James F Traynor said...

I think it comes down to this: the boys in the back room made a deal with the blacks (some of the blacks). We'll let you in on the deal, give you some room at the top , but you play by our rules. And our rules are - there's them and there's us. And we come first. Simple.

Denis Neville said...

“With us the two great divisions of society are not rich and poor, but white and black; and all the former, the poor as well as the rich, belong to the upper class, and are respected and treated as equals.” - John C. Calhoun

“To appreciate fully the inventiveness of right-wing populism, we have to look to the master class of the Old South. The Slaveholder created a quintessentially American form of democratic feudalism, turning the white majority into a lordly class, sharing in the privileges of prerogatives of governing the slave class. Slaveholders are 'not an exclusive aristocracy,' wrote Daniel Hudley in Social Relations in Our Southern States. 'Every free white man in the whole Union has just as much right to become a Oligarch.' This was not just propaganda: by 1860, James Oakes reminds us in The Ruling Race, there were 400,000 slaveholders in the South, making the American master class one of the most democratic in the world. In the words of Calhoun: 'With us the two great divisions of society are not rich and poor, but white and black; and all the former, the poor as well as the rich, belong to the upper class, and are respected and treated as equals.'" - Corey Robin, The Party of Loss, Harper’s Magazine

“People on the left often fail to realize this, but conservatism really does speak to and for the people who have lost something. It may be a landed estate or the privileges of white skin, the unquestioned authority of a husband or the untrammeled rights of a factory owner. The loss may be as material as money or as ethereal as a sense of standing. It may be a loss of something that was never legitimately owned in the first place; it may, when compared with what the conservative retains, be small…. “All conservatism begins with loss,” Andrew Sullivan rightly notes, which makes conservatism … the party of the loser.” – Cory Robin, The Reactionary Mind

James F Traynor said...

Look for the fractal, the rest is elaboration of the theme.

The Black Swan said...


I think it's more insidious then just inviting a few black people into the club to play by the rules. Just as millions of poor white people constantly for the interests of the wealthy in the hopes that they may be wealthy one day, now black people and other minorities can be sucked into the con as well. Poor people in the ghetto will now be easier to sucker into voting against their interests because one day even they could be president! even they can be the CEO of a massive corporation! Obama and these black CEOs are the great racial equalizers. Just not in the way anyone would hope. They now make everyone Equally susceptible to the great con that is the American Dream.

DW2000 said...

Karen, your article is great.

Denis, these are fantastic sources.
"Slavery by another Name" is incredibly important. And the private prison industry is something straight out of Dickens.

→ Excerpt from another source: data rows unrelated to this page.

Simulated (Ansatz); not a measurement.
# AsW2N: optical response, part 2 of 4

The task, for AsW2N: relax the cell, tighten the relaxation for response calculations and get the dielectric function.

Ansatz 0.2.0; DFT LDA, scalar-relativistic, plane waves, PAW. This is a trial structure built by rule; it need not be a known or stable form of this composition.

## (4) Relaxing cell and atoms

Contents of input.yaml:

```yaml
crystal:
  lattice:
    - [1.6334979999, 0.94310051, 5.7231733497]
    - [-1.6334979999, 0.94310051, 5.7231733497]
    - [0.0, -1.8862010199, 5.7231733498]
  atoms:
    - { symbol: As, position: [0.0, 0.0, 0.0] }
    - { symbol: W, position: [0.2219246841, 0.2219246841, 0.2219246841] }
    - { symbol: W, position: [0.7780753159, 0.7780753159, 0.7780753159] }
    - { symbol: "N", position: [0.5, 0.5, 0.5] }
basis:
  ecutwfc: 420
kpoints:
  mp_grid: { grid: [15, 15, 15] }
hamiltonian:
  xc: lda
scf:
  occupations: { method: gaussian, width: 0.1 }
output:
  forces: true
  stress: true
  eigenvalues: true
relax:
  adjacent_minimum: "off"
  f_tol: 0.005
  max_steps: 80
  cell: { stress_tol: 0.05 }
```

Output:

Valerie, I read your comments with great interest. I think you are off the mark here. Obama does not "disassociate himself from his race."

He just sang Al Green, (amazingly well I have to say...and I am no supporter of the guy)

He is married to a very culturally aware Black woman, has a Black attorney general, spoke out about the Gates case off the cuff.

I would also question the phrase "his race." He was raised by a white mother. And the whole concept of "race" is suspect in the eyes of most modern anthropologists.

He does not come from a characteristic African American cultural environment.

The whole question of "Black" is a
loaded one.

I don't endorse this "low self esteem" thing. You can say that about anyone at all...I think he has betrayed students, white workers and Black workers in a very even handed way.

There is a monumental amount wrong with the Obama administration as we all know. But not acting "black" enough or "betraying his race" is not on my list at least.

And yes, he ignores the progressive Black members of congress....and the white ones too!!!!

But we shouldn't feud amongst ourselves.

There is a real enemy out there...God knows.

I salute everyone who comments here.

Valerie said...


I encourage you to read a great article by Bruce Dixon

While I agree with you that classical anthropologists are distancing themselves from race in terms of categorising the characteristics of different races, as a sociological and cultural phenomenon, race is still a huge and recognized issue with cultural anthropologists. You can change the name of the term if you like, but it is an elephant in the room and it shouldn't be ignored. Too many people of colour are falling through the cracks under Obama's watch and he isn’t doing anything to stop it.

Why should Obama be especially attuned to people of colour? Well, because despite his white upbringing, Barry very much exploits his blackness when he wants something from the black community. He does it by implying he is one of them – their highest symbol of the heights a person of colour can reach. Do you really think a white Democrat could go to the Congressional Black Caucus (which is supposed to be representing the interests of their primarily black constituency) and demand that they stop whining, and get out of their robes and bedroom slippers and do what he tells them to do? No, he got away with that because he sells himself as a black man when it is convenient for him to do so. When Obama was elected in 08, the world celebrated because he was the first person of colour to be elected President of the U.S. What I find terribly wrong is that blacks give him their trust, expecting him to watch out for their interests – maybe because they expect him to know what it is like to be discriminated against – and he puts policy after policy into place that hurts people of colour disproportionately.

As for Michelle – when was she being such a strong black woman? When she was sitting on the board of Walmart? Because she is buddy, buddy with Oprah? From what I can see she is a faithful wife – just like Nancy Reagan. Does her loyalty to her( half-)black husband make her a strong black woman? Oh, maybe you were taken in by the photo op putting in the White House garden with a bunch of the poor black kids. I think Michelle tipped her hand when she took her girls on a VERY expensive trip to Europe during the aftermath of Katrina letting those people down in Hurricane Alley” eat cake” while they ate better cake.

But you are right. Obama’s betrayal of those who elected him to office based on his promises along the campaign trail extends beyond people of colour. It was just that the issue of Otis laying off black employees because he didn’t want his restaurant to seem anything other than white, reminded me too much of Obama and his own betrayal of those who expected better of him.

Denis Neville said...

Racial Cleansing in the U.S.A.

The forgotten history of racial cleansing in America, when thousands of Black Americans were driven from their homes and communities by violent, racist mobs. Between 1860 and 1920 hundreds of U.S. counties expelled their black residents.

“Banished: How Whites Drove Blacks Out of Town in America.” Independent Lens, PBS, 2007

And it still occurs. Just in more subtle forms: red-lining, redevelopment, gentrification, gated communities, all-white suburbs, the Katrina Diaspora.